On Wed, May 7, 2008 at 8:28 AM, Bruce Momjian <[EMAIL PROTECTED]> wrote:
> Brendan Jurd wrote:
>  > On Thu, May 8, 2008 at 12:17 AM, Tom Lane <[EMAIL PROTECTED]> wrote:
>  > > Bruce Momjian <[EMAIL PROTECTED]> writes:
>  > >  > I think it would be helpful for us to provide an infrastructure where
>  > >  > people who don't run their own servers to store their patches at a
>  > >  > stable URL where they can keep updating the content.  I did that with
>  > >  > the psql wrap patch and it helped me.
>  > >
>  > >  Actually, I find that that is a truly awful habit and I wish that people
>  > >  would *not* do it that way.  There are two reasons why not:
>  > >
>  > >  * no permanent archive of the submitted patch
>  > >
>  >
>  > Yes.  I can see how posting a URL to a patch would be convenient, but
>  > having the permanent record of the patch as submitted is important.
>  >
>  > What about uploading patches to the wiki?  That way we have the
>  > permanent record (change history), as well as the single authoritative
>  > location for fetching the latest version.
>
>  Right, I was assuming once the patch was uploaded it would be to our
>  infrastructure and would be permanent.

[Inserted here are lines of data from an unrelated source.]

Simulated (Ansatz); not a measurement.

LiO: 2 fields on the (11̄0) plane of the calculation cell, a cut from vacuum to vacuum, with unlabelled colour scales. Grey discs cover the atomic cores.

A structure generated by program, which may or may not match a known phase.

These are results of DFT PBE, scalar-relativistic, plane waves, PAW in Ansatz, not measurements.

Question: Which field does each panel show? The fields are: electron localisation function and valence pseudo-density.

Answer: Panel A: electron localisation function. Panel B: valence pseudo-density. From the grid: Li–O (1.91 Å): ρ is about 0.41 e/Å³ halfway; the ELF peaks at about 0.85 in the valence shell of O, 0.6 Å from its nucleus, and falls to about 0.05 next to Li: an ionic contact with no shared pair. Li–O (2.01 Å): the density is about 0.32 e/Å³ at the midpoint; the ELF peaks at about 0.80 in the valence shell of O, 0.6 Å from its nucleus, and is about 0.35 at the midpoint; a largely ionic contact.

Heck, I dont think patch submitters really care.  And Ill do whatever
is in the dev faq.
But Its a heck of a lot easier (for me) just to send them in email.
Plus it seems awkward to move a discussion thats taking place on
-hackers over to patches... Granted I could post to patches first,
wait an hour then send an email to hackers/reviewer and say hey!
updated patch here!  But it hardly seems worth it to me...  In fact I
would argue -patches should go away so we dont have that split.